Owen Jones has an epiphany: centrist Labour MPs are responsible for the rise of Jeremy Corbyn
One of the annoying things about being part of Britain’s marginalised political blogging community (see what I did there?) is the regular insult of seeing ideas first expounded on this blog being subsequently “appropriated” by high profile, celebrity journalists who come late to the party and then claim all the credit (and pageviews) for ideas that they did not originate.
I stay up late into the night ranting sometimes (I hope) semi-original analysis into WordPress, and then three months later some SW1-dweller pops up on the Sky News paper review making the same point as though it is astonishingly fresh insight, getting paid for being late to the party and taking all of the credit.
Meanwhile, on a completely unrelated note, Owen Jones has worked out that Jeremy Corbyn did not sweep to the leadership of the Labour Party in a vacuum, and that the rise of Corbyn was only made possible because of the accumulated failings of Labour’s centrist MPs.

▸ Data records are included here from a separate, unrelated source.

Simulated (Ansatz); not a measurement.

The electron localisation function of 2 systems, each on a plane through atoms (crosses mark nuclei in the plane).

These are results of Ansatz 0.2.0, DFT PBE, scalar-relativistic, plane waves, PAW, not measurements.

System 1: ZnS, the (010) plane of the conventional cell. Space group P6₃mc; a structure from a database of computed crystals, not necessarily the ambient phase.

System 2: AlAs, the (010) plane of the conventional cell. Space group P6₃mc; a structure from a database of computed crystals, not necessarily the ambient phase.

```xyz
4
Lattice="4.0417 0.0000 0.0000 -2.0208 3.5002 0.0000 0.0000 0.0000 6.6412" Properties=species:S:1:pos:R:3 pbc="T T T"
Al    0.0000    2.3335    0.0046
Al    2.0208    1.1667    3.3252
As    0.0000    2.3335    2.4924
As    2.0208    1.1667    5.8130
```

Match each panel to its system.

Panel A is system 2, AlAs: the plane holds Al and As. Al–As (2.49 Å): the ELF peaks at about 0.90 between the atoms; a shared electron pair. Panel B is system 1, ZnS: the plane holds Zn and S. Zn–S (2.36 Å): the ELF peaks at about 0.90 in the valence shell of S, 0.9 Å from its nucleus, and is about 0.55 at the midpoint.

From Owen’s totally original Guardian column (my emphasis in bold):
There are many decent Labour MPs, but it is difficult to think of any with the stature of the party’s past giants: Barbara Castle, Nye Bevan, Ernie Bevin, Herbert Morrison, Margaret Bondfield, Harold Wilson, Stafford Cripps, Ellen Wilkinson. Machine politics hollowed out the party, and at great long-term cost. If, last year, there had been a Labour leadership candidate with a clear shot at winning a general election, Labour members might have compromised on their beliefs: there wasn’t, and so they didn’t.
[..] Corbyn’s harshest critics claimed superior political nous, judgment and strategy, then launched a disastrously incompetent coup in the midst of a post-Brexit national crisis, deflecting attention from the Tories, sending Labour’s polling position hurtling from poor to calamitous, and provoking almost all-out war between Labour’s membership and the parliamentary party: all for the sake of possibly gifting their enemy an even greater personal mandate. They denounce Corbyn’s foreign associations, but have little to say about former leader Blair literally having been in the pay of Kazakhstan’s dictator Nursultan Nazarbayev, whose regime stands accused of torture and the killing of opponents. Corbyn’s bitterest enemies preach the need to win over middle-class voters, then sneer at Corbynistas for being too middle class (even though, as a point of fact, polling last year found that Corbyn’s voters were the least middle class). They dismiss Corbynistas as entryists lacking loyalty to the Labour party, then leak plans to the Telegraph – the Tories’ in-house paper – to split the party.
It is the absence of any compelling vision that, above all else, created the vacuum Corbyn filled. Despite New Labour’s many limitations and failings, in its heyday it offered something: a minimum wage, a windfall tax on privatised utilities, LGBT rights, tax credits, devolution, public investment. What do Corbyn’s staunchest opponents within Labour actually stand for? Vision was abandoned in favour of finger-wagging about electability with no evidence to back it up.
Corbyn’s opponents have long lacked a compelling vision, a significant support base and a strategy to win. When Labour fails at the ballot box, its cheerleaders are often accused of blaming their opponents rather than examining their own failures.
The same accusation can be levelled now at Corbyn’s opponents. They are, by turns, bewildered, infuriated, aghast, miserable about the rise of Corbynism. But they should take ownership of it, because it is their creation. Unless they reflect on their own failures – rather than spit fury at the success of others – they have no future. Deep down, they know it themselves.
Slow hand clap. Finally, acknowledgement from a “mainstream” political commentator of what this blog has been saying consistently, even back when a Jeremy Corbyn victory in the leadership election was seen as an absurdity.
Jeremy Corbyn did not become leader of the Labour Party in a vacuum. A cloud did not suddenly descend on Labour Party members, making them crazy and amenable to markedly more left-wing politics. There was no extraneous event on which blame can be pinned, save Ed Miliband’s disastrous tenure as Labour leader, culminating in the 2015 general election victory. The problems are far more deeply rooted, and go way back beyond Ed Miliband and Gordon Brown.
Good job, Owen.
Of course, readers of this blog will know that I have been consistently making the same point, repeatedly, stretching back well before the 2015 general election:
So well done Owen. You got there in the end, nearly a year late.
But now that this blog’s ideas have been given voice by the boy wonder, maybe they will actually receive some due consideration and debate.
Who needs acknowledgement or recognition or money or credit, anyway?